This reality came to the fore on Wednesday when bankers priced their bids for one-year treasury bills at very low rates. Several of them reached by Dawn said they were inspired by the statement made by the finance minister — and also had enough liquidity with them. The result: the cut-off yield on one-year T-bills fell 30 basis points as the State Bank sold Rs26 billion worth of these bills. But an SBP source said this fall in the cut-off was not indicative of further loosening of the monetary policy.
Bankers said the SBP accepted the bids for one-year T-bills at a maximum yield of 2.37 per cent down 30bps from the last cut-off of 2.67 per cent and siphoned off Rs25.4 billion from the banking system.
Senior bankers said the yield on one-year paper fell as most banks including the giant National Bank having excess liquidity came up with large bids tagged with demands of low yields. “That had to happen,” said treasurer of a foreign bank linking this to the fact that the central bank had set a very low auction target.
State-run National Bank beat all the banks in pricing its bids for the one-year bills. Out of the Rs26 billion bids accepted by the SBP, Rs24 billion bids were of NBP—and the rest of Citibank.
Bankers said the auction target of Rs25 billion set for three -month and one-year T-bills was significantly lower than the actual inflow of Rs32 billion through maturity of previously sold bills.
Besides, there was another inflow of Rs15 billion in the shape of maturity of a repo sale of T-bills by the central bank at an open market operation held earlier this month. Thus there was a total inflow of Rs47 billion in the market—and there had already been a surplus of Rs8 billion in the market. In other words the SBP set an auction target of Rs25 billion for T-bills—and also stuck to it—when the banking system was long by not less than Rs55 billion. That explains the aggressive bidding by the banks.

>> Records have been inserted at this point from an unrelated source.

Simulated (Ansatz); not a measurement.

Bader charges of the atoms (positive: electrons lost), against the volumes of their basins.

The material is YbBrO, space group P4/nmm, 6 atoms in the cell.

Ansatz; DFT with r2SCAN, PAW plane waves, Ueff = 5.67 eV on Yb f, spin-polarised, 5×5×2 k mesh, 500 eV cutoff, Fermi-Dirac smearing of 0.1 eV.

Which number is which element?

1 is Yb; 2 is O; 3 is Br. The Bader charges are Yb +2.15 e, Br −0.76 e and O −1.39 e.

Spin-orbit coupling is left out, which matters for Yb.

SBP said in a statement that it received total bids worth Rs75.5 billion—Rs70.2 billion for one-year T-bills and Rs5.3 billion for three-month bills. Of this it accepted Rs26 billion bids for one-year and ignored the rest.
SIGNAL: An SBP source said the fall in one-year T-bills rate simply mirrored the huge liquidity available in the market. “It is not a signal (about any change in the monetary policy stance),” he said.
SBP made last cut in its discount rate in November 2002 and has since been following a stable monetary policy. The discount rate still intact at 7.5 per cent has become irrelevant as the gap between this rate and T-bills rate has widened after sharp cuts in T-bills rates. The cut-off yield on six-month and one- year T-bills are at 1.8 per cent and 2.3 per cent respectively.